1. Ports
  2. Port 2245

Port 2245 has no officially registered service. IANA — the organization that manages port assignments — has not assigned this port to any protocol or application. It is a vacant address in the registered port range.

What Range This Port Belongs To

Port 2245 falls in the registered ports range, which spans 1024 to 49151.1

This range sits between two others:

  • Well-known ports (0–1023): Reserved for foundational protocols. HTTP lives at 80, HTTPS at 443, SSH at 22. These require IANA authorization to use.
  • Registered ports (1024–49151): Assigned by IANA upon request, but also usable by ordinary applications without special system privileges. Thousands of these are claimed; thousands are not.
  • Dynamic/ephemeral ports (49152–65535): Never assigned. Used temporarily by operating systems for outbound connections.

Registered ports are the middle tier — official enough to have a registry, but open enough that applications can listen on them without root access. Port 2245 is registered in the sense that it belongs to this range, but unassigned in the sense that no service has claimed it.2

Unofficial Uses

No widely-used application is known to use port 2245 by default. Some security databases note it has appeared in connection with malware activity — a common pattern for unassigned ports, since attackers occasionally pick obscure port numbers to avoid detection by rules targeting well-known ports. This doesn't mean something malicious is necessarily running on port 2245 on your system; it means the association exists in historical threat data.

If you see unexpected traffic on port 2245, investigate it. An unassigned port is not inherently suspicious, but unexplained traffic on any port warrants a look.

How to Check What's Listening on This Port

If you see port 2245 active on a system and want to know what's using it:

On Linux or macOS:

ss -tlnp | grep 2245
# or
lsof -i :2245

On Windows:

netstat -ano | findstr :2245

The process ID (PID) in the output will tell you which application opened the port. Cross-reference it with your process list (ps aux on Unix, Task Manager on Windows) to identify the program.

Why Unassigned Ports Matter

The port system works because most applications pick a consistent number and stick to it. HTTP is always 80. Your browser knows where to knock. But 65,535 ports exist, and only a fraction are officially claimed. The rest are available — and that availability is intentional.
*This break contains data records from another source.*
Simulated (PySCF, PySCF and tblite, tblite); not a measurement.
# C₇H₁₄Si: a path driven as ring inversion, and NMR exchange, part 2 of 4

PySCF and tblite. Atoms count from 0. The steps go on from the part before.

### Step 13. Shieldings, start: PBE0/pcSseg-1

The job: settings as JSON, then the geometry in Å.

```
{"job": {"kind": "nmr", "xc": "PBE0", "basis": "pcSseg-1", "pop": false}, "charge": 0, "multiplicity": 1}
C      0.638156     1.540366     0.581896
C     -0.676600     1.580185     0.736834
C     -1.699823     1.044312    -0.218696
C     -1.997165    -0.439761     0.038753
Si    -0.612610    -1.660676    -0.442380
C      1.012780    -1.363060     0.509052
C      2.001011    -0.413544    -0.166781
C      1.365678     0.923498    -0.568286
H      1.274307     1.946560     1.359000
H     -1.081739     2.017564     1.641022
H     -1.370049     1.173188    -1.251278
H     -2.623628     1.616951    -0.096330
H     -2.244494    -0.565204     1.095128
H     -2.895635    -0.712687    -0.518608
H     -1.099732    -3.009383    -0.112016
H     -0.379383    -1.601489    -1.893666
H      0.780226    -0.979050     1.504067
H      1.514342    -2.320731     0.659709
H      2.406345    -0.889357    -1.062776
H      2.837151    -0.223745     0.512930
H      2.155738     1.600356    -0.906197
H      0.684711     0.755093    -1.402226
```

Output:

Applications that need a port but don't require global coordination pick from the registered or ephemeral range and document it locally. Internal tools, game servers, development proxies, and custom protocols all live here. The unassigned registered ports are not empty space; they're capacity. They're where the next generation of protocols will eventually live before anyone thinks to register them.

Port 2245 is currently unclaimed. That could change.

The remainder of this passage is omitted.